Thomas Jefferson is famously quoted as saying, “The most valuable of all talents is that of never using two words when one will do”- Wise words that I often try to remind myself of when I’m typing an overly wordy email!
However, most of the time, one word or even a short phrase is simply not enough to convey what we mean.
If you work with children who use AAC you will know that moving from single words to combining words is a big deal!! You know the way musicians talk about ‘the difficult second album’? I sometimes think of it in these terms when working with children who use AAC- ‘The difficult second word’..!
Some children get ‘stuck’ at the single word stage for quite some time. Communicating through single words is not only limiting but it also leaves our message open to misinterpretation.
I’ll give you an example- I work with a young girl who uses an eye-gaze communication aid and who happens to be a Justin Bieber fan (Who doesn’t love a bit of ‘Despacito’?!). It is not unusual to hear her announce, “Justin Bieber!” (2 words but 1 symbol!)

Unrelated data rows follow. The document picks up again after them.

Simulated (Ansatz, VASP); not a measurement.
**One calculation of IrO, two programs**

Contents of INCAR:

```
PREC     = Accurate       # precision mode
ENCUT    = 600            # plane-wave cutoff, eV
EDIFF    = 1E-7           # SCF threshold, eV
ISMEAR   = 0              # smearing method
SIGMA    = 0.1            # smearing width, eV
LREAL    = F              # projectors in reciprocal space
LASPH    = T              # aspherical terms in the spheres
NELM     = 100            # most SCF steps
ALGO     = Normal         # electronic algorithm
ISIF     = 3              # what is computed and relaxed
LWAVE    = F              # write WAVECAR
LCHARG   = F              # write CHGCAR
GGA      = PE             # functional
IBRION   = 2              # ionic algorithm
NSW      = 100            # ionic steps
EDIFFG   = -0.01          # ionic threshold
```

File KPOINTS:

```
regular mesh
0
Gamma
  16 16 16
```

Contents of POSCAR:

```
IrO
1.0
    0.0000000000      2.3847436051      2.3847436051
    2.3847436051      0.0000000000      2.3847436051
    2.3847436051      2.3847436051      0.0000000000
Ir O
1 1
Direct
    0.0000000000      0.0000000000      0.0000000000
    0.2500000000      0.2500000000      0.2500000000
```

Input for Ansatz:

Now what does this mean? I model combining 2 symbols- “Are you telling me that you ‘like‘ ‘Justin Bieber’? Or you ‘want‘ ‘Justin Bieber’ on YouTube?” Equally, it could mean, “Look, Justin Bieber just walked past!”
Implausible, yes, but one word can have multiple meanings!
So how do we move our children using AAC past single words on to the tricky concept of making phrases? Here are a few ideas to try!
– Core words are key
Quite frequently, children starting out using AAC will have a very ‘noun heavy’ vocabulary. That’s because requesting has possibly been their main function of communication.
Typically, the most frequently used words by verbal children are NOT nouns- They are modifiers (more, different, some), verbs (help, like, stop), pronouns (I, you, they), etc. These are what we think of as core words.
Core words are the words that we use again and again in a variety of contexts. Here is a lovely list compiled by AAC Language Lab of 100 important core words. This list combines the research of multiple authors, interested in the high frequency words of children:
The thing about core words is that they are often the foundation for forming a phrase. Have a look at the list and think of how many simple phrases you can make using these words alone! And then when you start to add in all those nouns that a child already knows, there are endless combinations of phrases that can be created and used in multiple contexts!
So when you are introducing an AAC system, don’t forget to always provide access to core words and constantly model their use!
This is a standard principle of language development; when a young, verbal child is learning to speak and they say a word such as “Car!”, an adult adds an extra word to model a phrase e.g “Yes, fast car!”
This principle is exactly the same for AAC users! The only modification is that we model this using their AAC device (this may be a high tech VOCA or a simple communication book).
The child points to “Cake” in their communication book and you then expand on this, adding an extra word, pointing to the symbols and saying, “Oh, ‘more’ ‘cake’!”
– Repeated phrase structures
There are lots of set phrase structures that we use in the English language again and again e.g Person + Verb (“Joe is reading”). It makes sense that we introduce our AAC users to certain phrase structures, creating opportunities to use variations of a phrase multiple times in one activity.
Here are a few possible word combinations that can be targeted in motivational activities:
– Person + ‘turn’– When playing a group game, give your child using AAC an important role- They have to tell the group whose turn it is using the person’s name + the word ‘turn’. This is a nice way to introduce word combinations as the word ‘turn’ remains the same each time, only the person’s name has to change! Also don’t forget to model ‘my turn’ and ‘your turn’, introducing pronouns.
– ‘More’ + artist’s name– Make a YouTube playlist of your child’s favourite songs. During each song, pause the track at least once. The child then has to request ‘more’ + the artist’s name. To expand on this, add a few songs that they can’t stand! Then you can work on ‘stop’ + artist’s name!
– Person + verb- Play an adapted version of ‘Simon Says’; the child has to choose a person and then an action for them to perform. Most children particularly enjoy involving class staff in this game (e.g “Mrs Smith dance”)…! Class staff might not enjoy it as much but hey, it’s all in the name of communication!
– Opinion + activity- Children like to talk about their hobbies…but even more than that, they like to give opinions! I tend to start with symbols for ‘like’ and ‘don’t like’ and then introduce more specific opinion words such as ‘funny’, ‘boring’, ‘exciting’, etc. This idea works well as a group activity. Each child can choose an activity and then give an opinion e.g ‘Like swimming’, ‘Don’t like cooking’, etc.
– ‘Want’ + body part/clothes- A simple game to play with Mr Potato Head! e.g. “Want eyes”. Easy but effective!
Once a child has a solid bank of 2 word phrases, it won’t be long before they start experimenting with adding more words. They will have now established the concept of joining words together and you can continue to model how to expand things further.
In the world of music, the third album is never as difficult as the second…In the world of communication, once those second words become spontaneous, three and four word phrases shouldn’t be far behind!